I Went To Hack Day and It Was Pretty Good

I just got back from “Yahoo! Hack Day”, an ultra-nerdy convention of sorts put on at Yahoo! in Sunnyvale. It was sort of reminiscent of the now-defunct MacHack conventions I went to in the early naughties (2000 and 2001 I think) except it was free, more conveniently located here in Silicon Valley instead of Detroit (?!?!? I know there is a perfectly logical story behind why MacHack was in Detroit that I would knowingly nod my head at while I was hearing, but I repeat: ?!?!?), and more focused on web technologies (Yahoo! APIs, specifically).

I went there right after work on Friday, checked in, and put my name on the “looking for teammates” whiteboard. There was free pizza, and then a concert outside by Beck. The concert was fine — there were a lot of hangers-on (hanger-ons?), folks who were there just for the concert — but I was distracted by brainstorming about what I would do for the veritable hack contest that was about to start. By the way, Beck seems to really be into marionettes. I do love a good puppet show.

I met up with a clever young whippersnapper by the name of Sandro who was also interested in using the web development tools that I have been using lately (“Django” — see http://djangoproject.com/) and we went through some ideas and finally settled on what he cleverly called Flick Rel8. It’s sort a license-platey name. It’s a game: we download pointers to a bunch of Flickr images that are labeled with popular tags. Then we show three images with tag A is a row, followed by a stack of four images with tags A, B, C, D in some random order. The user has to guess which of the four images has the same tag as the first three.

The tag is not displayed (although it is available as a hint). So you have to look at the images and figure out what they have in common… and then find a fourth image that has the same thing. It’s like the SAT, Flickr-style.

We spent a lot of time developing and not a lot trying it, so I still don’t know if it ends up being fun. I don’t think it was that fun with the data set we had, but I think you could make it fun, especially if you limited the tag list to a certain class of tags — maybe concrete nouns and adjectives. For example, “2006” is a pretty lame tag for this purpose.

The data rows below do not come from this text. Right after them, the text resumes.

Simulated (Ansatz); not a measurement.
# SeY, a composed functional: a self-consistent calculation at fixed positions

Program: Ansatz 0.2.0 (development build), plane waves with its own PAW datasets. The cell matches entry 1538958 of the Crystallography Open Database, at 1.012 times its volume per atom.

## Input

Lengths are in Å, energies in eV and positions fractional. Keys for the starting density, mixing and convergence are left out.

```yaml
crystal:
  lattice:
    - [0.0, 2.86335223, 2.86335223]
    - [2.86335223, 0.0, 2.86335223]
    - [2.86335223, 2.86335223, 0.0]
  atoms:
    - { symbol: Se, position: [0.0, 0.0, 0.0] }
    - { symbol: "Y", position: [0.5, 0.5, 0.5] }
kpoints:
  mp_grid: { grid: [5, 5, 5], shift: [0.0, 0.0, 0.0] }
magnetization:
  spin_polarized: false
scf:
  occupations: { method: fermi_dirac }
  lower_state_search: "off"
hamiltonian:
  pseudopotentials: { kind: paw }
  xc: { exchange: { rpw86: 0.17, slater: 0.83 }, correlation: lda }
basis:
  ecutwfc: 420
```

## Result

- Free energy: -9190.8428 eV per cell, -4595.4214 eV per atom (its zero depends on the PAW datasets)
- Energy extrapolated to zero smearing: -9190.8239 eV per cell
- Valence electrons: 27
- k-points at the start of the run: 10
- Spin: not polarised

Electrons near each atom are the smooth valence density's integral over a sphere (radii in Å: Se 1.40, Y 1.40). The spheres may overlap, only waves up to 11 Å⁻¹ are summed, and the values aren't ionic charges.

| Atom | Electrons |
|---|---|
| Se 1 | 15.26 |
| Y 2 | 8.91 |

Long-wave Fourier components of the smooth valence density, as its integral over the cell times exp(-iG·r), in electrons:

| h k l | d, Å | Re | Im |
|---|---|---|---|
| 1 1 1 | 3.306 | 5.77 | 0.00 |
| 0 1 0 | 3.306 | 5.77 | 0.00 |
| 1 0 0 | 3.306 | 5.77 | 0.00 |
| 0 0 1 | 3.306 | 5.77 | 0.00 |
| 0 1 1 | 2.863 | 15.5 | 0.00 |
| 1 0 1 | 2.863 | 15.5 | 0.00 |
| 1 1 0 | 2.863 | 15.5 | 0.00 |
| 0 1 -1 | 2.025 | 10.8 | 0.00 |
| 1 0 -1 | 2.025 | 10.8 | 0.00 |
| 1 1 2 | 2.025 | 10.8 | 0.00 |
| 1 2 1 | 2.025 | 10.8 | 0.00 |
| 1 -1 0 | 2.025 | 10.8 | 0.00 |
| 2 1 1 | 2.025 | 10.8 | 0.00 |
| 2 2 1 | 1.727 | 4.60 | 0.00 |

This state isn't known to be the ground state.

The conference staff showed us clips from that indicated that every local news channel had a story about the conference.. Yahoo! must have some killer publicists. One dorky reporter disclosed the difference between “hackers” who are talented computer folk who mean no harm and “crackers” who try to break into computers. The irony was that he was the biggest cracker of them all.

Then at 3 PM, our hours of manic work came to an end. The 55-some odd teams took turns displaying their hacks. We were number 32. I started off with a joke that I knew would work with that audience, and indeed, it got a big laugh. It’s interested being able to not appear nervous in front of a crowd and to be able to be confident about getting a laugh.

All the stories had this spin that seemed to try to make the conference seem elite, or cool, or possibly even hip. I think Beck being there added to that sheen. I dunno, I think nerds are by definition not very cool. See Paul Graham’s essay on this. But so what? Why can’t things just be what they are?

All in all, a good time. I am exhausted, and I did not even stay up all night, as some people did (many camped out on the lawn). I met some good people. And I got to hack on computers, a thing I’ve been enjoying a lot more of lately.